Okay, it is obvious that a hardware lesson is needed because you guys just aren't getting it. First and foremost, looking at this at the hardware level is NOT too low level. How do you measure a software program? How do you say one software implementation is faster that the other? By the size of the code? By the number of instructions? NO. You measure it according to how quickly it runs on the hardware. Therefore, if you want to know if ++i is really faster that i++, you have to look at it at the hardware level. Assembly code is not going to tell you anything.
As for the hardware, for simplicity sake, let's use a dual-core processor, and then we'll move on to single core. For your ++i implementation, this is how it will work.
CPU1 | CPU2
increment value 1 |
increment value 2 |
increment value .... |
wait until all increment have completed |
.... |
.... |
return value |
Now, consider the use of a temp
CPU1 | CPU2
copy value 1 | increment value 1
copy value 2 | increment value 2
copy value .... | increment value ......
return value | wait for all increments to complete
(EDIT: Sorry, spaced didn't appear. | mark operations used on different CPUs)

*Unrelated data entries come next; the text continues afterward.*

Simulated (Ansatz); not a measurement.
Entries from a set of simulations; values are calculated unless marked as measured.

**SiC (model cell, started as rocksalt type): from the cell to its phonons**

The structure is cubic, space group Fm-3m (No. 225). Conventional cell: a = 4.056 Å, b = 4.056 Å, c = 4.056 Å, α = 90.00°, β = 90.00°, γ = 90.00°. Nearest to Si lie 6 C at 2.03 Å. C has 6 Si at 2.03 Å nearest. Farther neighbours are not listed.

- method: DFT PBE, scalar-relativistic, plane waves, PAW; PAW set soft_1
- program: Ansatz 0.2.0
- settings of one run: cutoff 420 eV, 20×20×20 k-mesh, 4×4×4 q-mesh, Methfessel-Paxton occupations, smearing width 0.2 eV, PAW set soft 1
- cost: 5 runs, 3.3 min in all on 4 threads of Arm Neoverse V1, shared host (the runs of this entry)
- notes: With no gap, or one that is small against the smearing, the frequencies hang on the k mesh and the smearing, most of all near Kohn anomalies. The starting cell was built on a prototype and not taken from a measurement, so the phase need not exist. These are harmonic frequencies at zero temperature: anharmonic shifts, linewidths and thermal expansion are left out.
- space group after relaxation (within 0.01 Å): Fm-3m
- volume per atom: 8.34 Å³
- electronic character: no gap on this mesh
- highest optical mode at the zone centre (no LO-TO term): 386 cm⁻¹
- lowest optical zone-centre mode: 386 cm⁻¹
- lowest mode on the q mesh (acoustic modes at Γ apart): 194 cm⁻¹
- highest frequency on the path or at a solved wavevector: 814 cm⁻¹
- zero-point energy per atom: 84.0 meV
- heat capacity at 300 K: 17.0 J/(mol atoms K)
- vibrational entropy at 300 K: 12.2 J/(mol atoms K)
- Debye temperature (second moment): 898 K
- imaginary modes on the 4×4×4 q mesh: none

Now, which one completes first? The second implementation, use with the i++. And contrary to popular belief, you don't need to thread the process for this to work. The CPU is capable of determining independent, non-specified operations and executing them concurrently. Don't have a dual core? A hyper-threaded computer will do the same thing. Using
Tomasulo's algorithm, and the fact that all microprocessor architectures since, I believe, the Pentium II Pro implement this algorithm in order to perform out-of-order execution and out-of-order completion, a hyper-threaded computer can take in more than one instruction at a time, and can therefore still execute the above code as shown.
Now if you want to tell me again how exactly it is that ++i executes faster, I'm all ears. As for the original statement,
prefix increment can be faster than postfix, but never slower, this is completely wrong. Consider:
j = array[i++] vs. j = array[++i] (ignore that these are two different values)
add temp,i,0 ; store i in temp
inc i ; increment i
st j, array(temp) ; store result in j
vs.
inc i
st j, array(i)
Which one happens faster? Neither if your compiler sucks. If the compiler is doing its job, the first one will execute faster due to the RAW stall of the second. So the stalls are exceptionally important.
Point is, the only metric for measuring how quickly code executes is in clock cycles, and you can't determine clock cycles if you don't understand the hardware. Feel free to disagree if you like, but you'll be wrong if you do so. I have a Master's in Computer Engineering with a specialty in processor architecture. I have several other people with Ph.D's in Computer Engineering who concur with what I have said. If you want to ask ANY other computer engineer with such specialties, feel free. They'll tell you the same thing. The claims that ++i may occasionally run faster than i++ may have been valid in older architectures, but like I said, this is no longer the case.